February 10, 2021

State police union leader accuses New Mexico lawmakers of attacking law enforcement

Sgt. Jose Carrasco, president of the union representing New Mexico State Police officers. Image taken from video

The president of the New Mexico State Police Association is accusing Democratic lawmakers of pursuing legislation that would give criminals more rights than police and take away tools he says officers need to safely do their jobs.

“One of the things that needs to be said is the attack on law enforcement by our current legislators,” Sgt. Jose Carrasco, president of the union representing state police officers, said in a 15-minute video to lawmakers and New Mexico residents.

“When you have senators and representatives personally attacking law enforcement, creating laws that basically tie our hands so we can’t enforce the laws, we can’t protect ourselves, we can’t protect the citizens, something finally has to be said,” Carrasco said in the video, posted Monday on YouTube. It had received more than 3,800 views by Tuesday evening.

“I know it’s going to upset some people,” added Carrasco, who did not return a message seeking comment.

In the video, Carrasco pointed to three specific pieces of legislation, starting with Senate Bill 227, which is sponsored by Democratic Sen. Linda Lopez of Albuquerque. He noted the bill is called the “inspection of police misconduct investigation” but said the title is misleading.

SB 227, which has not yet faced a committee hearing, actually doesn’t have a title but calls for several law enforcement reforms, including a procedure for reviewing investigations of officer misconduct and restrictions on officer use of physical force.

“It’s taking the tools away from us, our less lethal option tools, to be able to effect an arrest peacefully and without having to use any deadly force,” he said. “However, [Sen.] Lopez is taking that ability away from us.”

The measure would prohibit law enforcement officers from using force unless they had first tried all possible deescalation efforts. It also would ban the use of rubber bullets and chokeholds, and says officers “shall not direct a dog to bite a person.”

“We can’t even use a canine anymore, like at all,” Carrasco said. “They’ve taken all the tools that we use to go in there and hopefully take the people or person into custody without having to use lethal force. You’re taking that away from us. I hope, I hope and I pray, that I can at least have a fighting chance and have my ballistic vest on when I go into the residence. I hope that we can still do that.”

In a statement, Lopez wrote there is no reason for police to use deadly force “when it is not absolutely necessary and clear alternatives to deescalate a situation exist.”

“Bad practices by bad actors have resulted in heartbreak and tragedy for so many in our communities, especially people of color, who are disproportionately the victims of police violence,” she wrote.
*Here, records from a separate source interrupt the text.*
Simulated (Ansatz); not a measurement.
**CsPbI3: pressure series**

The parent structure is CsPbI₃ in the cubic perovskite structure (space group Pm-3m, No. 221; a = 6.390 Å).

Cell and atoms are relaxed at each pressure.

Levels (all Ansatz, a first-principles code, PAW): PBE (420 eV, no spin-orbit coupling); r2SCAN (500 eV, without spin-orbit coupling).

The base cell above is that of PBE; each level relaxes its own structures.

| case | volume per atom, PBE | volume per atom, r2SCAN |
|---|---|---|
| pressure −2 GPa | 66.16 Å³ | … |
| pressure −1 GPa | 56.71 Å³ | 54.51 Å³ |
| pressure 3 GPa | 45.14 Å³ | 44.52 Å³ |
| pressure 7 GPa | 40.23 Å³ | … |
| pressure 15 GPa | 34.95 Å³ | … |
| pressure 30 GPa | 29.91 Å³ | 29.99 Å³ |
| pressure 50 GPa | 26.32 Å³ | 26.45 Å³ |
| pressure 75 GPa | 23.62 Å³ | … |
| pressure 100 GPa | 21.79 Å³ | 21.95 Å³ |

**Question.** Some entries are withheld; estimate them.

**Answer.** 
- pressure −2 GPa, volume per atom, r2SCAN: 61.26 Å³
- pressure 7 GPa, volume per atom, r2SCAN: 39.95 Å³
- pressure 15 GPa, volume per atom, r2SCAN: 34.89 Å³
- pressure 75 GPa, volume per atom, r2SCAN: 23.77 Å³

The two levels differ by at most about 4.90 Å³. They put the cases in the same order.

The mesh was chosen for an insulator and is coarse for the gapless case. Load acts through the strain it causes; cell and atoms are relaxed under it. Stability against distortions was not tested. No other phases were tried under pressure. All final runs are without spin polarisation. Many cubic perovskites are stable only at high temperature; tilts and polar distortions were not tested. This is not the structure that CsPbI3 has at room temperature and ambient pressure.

Aaron Velarde, president of the Bernalillo County Deputy Sheriff’s Association, said law enforcement encounters are dynamic, and it isn’t always feasible to attempt deescalation, especially during violent encounters where the life of an officer or the lives of others are at risk.

“This bill places egregious burdens on law enforcement and removes an officer’s ability to resolve situations utilizing less than lethal options,” he said. “By removing these tools from law enforcement, this bill actually increases the likelihood that deadly force will be utilized. This is not the situation that we want to place our officers or the public in.”

Lopez wrote that while police union leaders have to advocate solely on behalf of their members, she has to “weigh all the facts” as a senator, including that the Albuquerque Police Department has been under federal oversight because of a “pattern and practice” of unconstitutional “use of force” and “deadly force.”

“By requiring the establishment of use-of-force policies and de-escalation protocols state-wide as standard operating procedure, we can get to the root of this problem and properly train our law enforcement community to handle situations in a way that will keep everyone safer,” she wrote.

Carrasco warned lawmakers “it’s going to be the criminals using deadly force on the officers that are trying to enforce your laws that you wrote.”

Carrasco also took issue with House Bill 4, which would prohibit “qualified immunity” as a defense to legal claims filed against government agencies and would allow people to file lawsuits in state courts over violations of their constitutional rights.

“There are bad senators, bad representatives, bad doctors, bad priests, bad nurses. There’s bad in every single profession. But yet, we’re the ones that get picked on nonstop,” he said.

Carrasco also took a direct aim at the sponsor, House Speaker Brian Egolf, D-Santa Fe, who noted the death of a state police officer last week as he wrapped up a news conference.

“One thing that I wanted to tell you, Mr. Egolf, and I wish I could tell you face to face, is that my brothers and sisters do not appreciate you making a comment about our brother at all,” Carrasco said, referring to Egolf’s comments shortly after the fatal shooting of Officer Darian Jarrott near Deming.

“It wasn’t even heartfelt,” Carrasco said. “We would just wish that you … just didn’t say anything about our fallen brother because he’s one of the ones that you’re trying to take rights away from, too.”

Egolf wrote in a statement he invited Carrasco for a meeting Wednesday afternoon at the Capitol to discuss his bill in its current form.

“After extensive revisions in the House Judiciary Committee [on Monday], the bill addresses all of the concerns he discussed in his video, and I am glad to walk him through each modification made,” Egolf wrote. “Sergeant Carrasco informed me he plans to read the bill before our meeting [Wednesday], and I look forward to a positive discussion.”

In the video, Carrasco also raised concerns about a controversial bill that would eliminate mandatory minimum sentences for a number of crimes — including criminal sexual penetration of a minor.

“So somebody that commits a rape on a child, they want to remove the minimum sentence, and there’s other heinous crimes in there,” he said, referring to House Bill 140, which has been tabled indefinitely.

“As the laws stand right now, some of these people that commit some horrendous crimes are … out in the street before we even leave the parking of the jail,” Carrasco added. “This only makes it worse when the minimum sentences are being removed and the criminals are allowed to go back in the street to continue their life of crime, continue victimizing our families, breaking into their homes, stealing their cars, stealing their identity, committing all kinds of crimes, killing, murdering people.”

Carrasco urged New Mexico residents to contact their lawmakers and tell them to “stand by law enforcement.”